Home

Predicting text: from bigram bag of words to transformer

This is my write up of what I learned following Andrej Karpathy's excellent Makemore series on learning to build large language models. I take tangents in order to explore some aspects in more detail, but I don't provide full explanations for everything, nor the full code, which can be found here. I wrote my code with Jax rather than Pytorch, and show snippets below. As we progress through the article we build bigger and better models for text completion.

Bigram bag of words

A bag of words model is an extremely simple model which assigns the probability of a token to the fraction of tokens in the training set which are that token. A bigram bag of words goes a small step further by predicting pairs of characters based on the proportion of pairs for which token A is followed by token B. Consider a character-level (tokens are single characters) bigram bag of words model trained on the following text, focussing on the letter o.

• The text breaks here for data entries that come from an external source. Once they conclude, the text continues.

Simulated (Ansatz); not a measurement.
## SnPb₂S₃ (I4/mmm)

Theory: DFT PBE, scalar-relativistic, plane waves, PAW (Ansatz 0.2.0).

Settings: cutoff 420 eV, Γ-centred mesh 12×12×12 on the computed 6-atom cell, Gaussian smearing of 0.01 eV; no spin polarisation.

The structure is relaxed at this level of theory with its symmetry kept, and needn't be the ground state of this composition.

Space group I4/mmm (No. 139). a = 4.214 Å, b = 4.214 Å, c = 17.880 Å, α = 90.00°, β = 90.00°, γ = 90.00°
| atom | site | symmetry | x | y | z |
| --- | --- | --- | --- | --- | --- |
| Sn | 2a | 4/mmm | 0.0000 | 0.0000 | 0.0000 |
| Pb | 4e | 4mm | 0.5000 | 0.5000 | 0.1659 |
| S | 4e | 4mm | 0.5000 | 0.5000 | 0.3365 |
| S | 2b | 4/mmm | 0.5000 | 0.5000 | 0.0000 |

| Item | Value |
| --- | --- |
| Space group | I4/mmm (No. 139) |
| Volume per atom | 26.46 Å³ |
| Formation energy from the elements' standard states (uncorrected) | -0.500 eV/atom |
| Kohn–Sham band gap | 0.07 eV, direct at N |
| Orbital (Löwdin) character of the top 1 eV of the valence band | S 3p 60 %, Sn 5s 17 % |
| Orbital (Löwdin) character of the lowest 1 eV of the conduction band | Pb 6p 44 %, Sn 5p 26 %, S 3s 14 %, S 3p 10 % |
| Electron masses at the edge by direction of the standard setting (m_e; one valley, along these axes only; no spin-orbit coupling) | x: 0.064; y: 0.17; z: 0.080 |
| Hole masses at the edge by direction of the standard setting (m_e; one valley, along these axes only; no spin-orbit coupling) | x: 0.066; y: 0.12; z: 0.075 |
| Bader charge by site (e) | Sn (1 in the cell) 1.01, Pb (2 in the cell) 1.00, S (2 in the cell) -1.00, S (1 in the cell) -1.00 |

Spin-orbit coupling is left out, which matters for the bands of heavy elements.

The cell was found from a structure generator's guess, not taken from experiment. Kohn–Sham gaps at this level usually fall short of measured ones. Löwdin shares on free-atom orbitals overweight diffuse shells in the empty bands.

    The quick brown fox jumped over the lazy dog.

The letter o occurs three times and is followed by x, v, and g. A bag of words model would assign next character probabilities of $P(x \mid o) = P(v \mid o) = P(g \mid o) = 1/3$ and 0 otherwise.

bigram_to_count: dict[tuple[str, str], int] = {}
# words is list of common names: https://github.com/karpathy/makemore/blob/master/names.txt
for word in words:
    # Designate . as a special start/end character.
    word = ["."] + list(word) + ["."]
    for char1, char2 in zip(word, word[1:]):
        bigram = (char1, char2)
        bigram_to_count[bigram] = bigram_to_count.get(bigram, 0) + 1

import numpy as np
bigram_matrix = np.zeros((27, 27), dtype=int)
for (char1, char2), count in bigram_to_count.items():
    i, j = char_to_index[char1], char_to_index[char2]
    bigram_matrix[i, j] = count

Maximum likelihood estimation

Assuming that bigrams are independent and identically distributed random variables, the probability distribution with the maximum likelihood for the training data is the bigram bag of words model. To show this, we will find the probability distribution $p$ such that

$$\hat{p} = \arg\max_{p} ; P(\text{training data} \mid p)$$

by maximising the likelihood

$$L(p) = P((x_1,x_2), \dots, (x_{N-1},x_N) \mid p) = \prod_{i=1}^{N-1} p(x_i,x_{i+1})$$

$$= \prod_{(u,v) \in \mathcal{B}} p(u,v)^{c_{uv}}$$

where in the previous line bigrams $(u,v)$ in the bigram set $\mathcal{B}$ are grouped together, e.g.

$$P(\text{banana} \mid p) = p(\text{ba}) p(\text{an}) p(\text{na}) p(\text{an}) p(\text{na})$$

$$= p(\text{ba}) p(\text{an})^2 p(\text{na})^2 .$$

Maximising the log-likelihood is easier

$$\log L(p) = \sum_{(u,v)\in\mathcal{B}} c_{uv}\log p(u,v)$$

and must be done following certain constraints

$$\sum_{(u,v)\in\mathcal{B}} p(u,v)=1 \quad\text{and}\quad p(u,v)\ge 0$$

in order to have a valid probability distribution. In order to maximise $\mathcal{L}(p)$ while simultaneously satisfying the constraints we form the Lagrangian

$$\mathcal{L}(p,\lambda) = \sum_{(u,v)} c_{uv}\log p(u,v) + \lambda!\left(1 - \sum_{(u,v)} p(u,v)\right),$$

and optimise $\mathcal{L}(p,\lambda)$ such that

$$\frac{\partial \mathcal{L}}{\partial p(u,v)} = \frac{\partial \mathcal{L}}{\partial \lambda} = 0.$$

From which we find

$$\frac{\partial \mathcal{L}}{\partial p(u,v)} = \frac{c_{uv}}{p(u,v)} - \lambda = 0,$$

and

$$\frac{\partial \mathcal{L}}{\partial \lambda} = 1 - \sum_{(u,v)} p(u,v) = 0 \quad\Rightarrow\quad \sum_{(u,v)} p(u,v) = 1.$$

$$\lambda \sum_{(u,v)} p(u,v) = \sum_{(u,v)} c_{uv} \Rightarrow \lambda = N,$$

where $N = \sum_{(u,v)} c_{uv}$ is the total number of bigrams.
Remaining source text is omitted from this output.